I have now left Imperial, so I am moving the April 2017 release of my disaggregated electricity dataset, UK-DALE, from my Imperial FTP server to the UK Energy Research Council’s Energy Data Centre. It will take some time to transfer (it’s 10 TBytes!) but you can already see some of the data on the EDC.

Also, because I am unlikely to be working on energy disaggregation in the foreseeable future, and because it isn’t really practical to store and publish more than 10 TBytes of data without a university’s faster Internet connection, I have stopped recording UK-DALE in my house (House 1). It’s also a little tedious to collect data from a house; and we’re about to do some building work so the plugs and data logger would have been disturbed anyway. So the April 2017 update will be the last update of UK-DALE! I felt a little sad taking it all apart; I really enjoyed engineering the data collection system.

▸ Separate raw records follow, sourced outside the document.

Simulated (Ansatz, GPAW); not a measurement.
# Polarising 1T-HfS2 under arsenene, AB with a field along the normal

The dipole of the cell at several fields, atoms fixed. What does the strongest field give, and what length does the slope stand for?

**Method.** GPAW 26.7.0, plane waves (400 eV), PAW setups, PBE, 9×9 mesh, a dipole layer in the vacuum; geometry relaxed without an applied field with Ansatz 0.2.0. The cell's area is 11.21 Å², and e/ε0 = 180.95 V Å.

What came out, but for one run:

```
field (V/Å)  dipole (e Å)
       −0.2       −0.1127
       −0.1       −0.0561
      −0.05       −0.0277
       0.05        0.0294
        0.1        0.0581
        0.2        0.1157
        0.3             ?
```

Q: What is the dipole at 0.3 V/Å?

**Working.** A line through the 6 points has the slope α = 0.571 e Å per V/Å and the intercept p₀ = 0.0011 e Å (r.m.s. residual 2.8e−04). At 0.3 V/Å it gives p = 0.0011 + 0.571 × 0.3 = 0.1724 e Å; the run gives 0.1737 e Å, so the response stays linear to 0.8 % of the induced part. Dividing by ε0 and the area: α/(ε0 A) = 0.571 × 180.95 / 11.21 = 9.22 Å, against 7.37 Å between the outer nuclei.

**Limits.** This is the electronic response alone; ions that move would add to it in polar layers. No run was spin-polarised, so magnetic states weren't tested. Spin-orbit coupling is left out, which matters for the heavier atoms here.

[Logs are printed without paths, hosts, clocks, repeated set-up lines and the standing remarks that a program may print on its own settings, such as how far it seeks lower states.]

On the up-side, removing the data collection system will probably - and somewhat ironically - reduce our home’s energy consumption (because the plugs and data logger constantly draw power)! With all the individual appliance monitors (IAM) connected, our power demand never dropped below 145.3 VA (apparent), 108.6 W (active) (as measured by my sound-card-power-meter). After unplugging all but one IAM, our minimum power demand dropped to 112.2 VA (apparent), 84.1 W (active). And, after disconnecting the data logger, that should drop by another 14 W (12 W for the PC, 2 W for the IAM connected to the PC)! So that’s a total drop of 38.5 W (active) that was constantly being drawn: an energy saving of 0.9 kWh per day! Subtracting the energy consumed by the IAMs, UK-DALE House 1 actually submetered about 87% of the home’s energy consumption, not 80% as stated in Table 1 of our UK-DALE paper.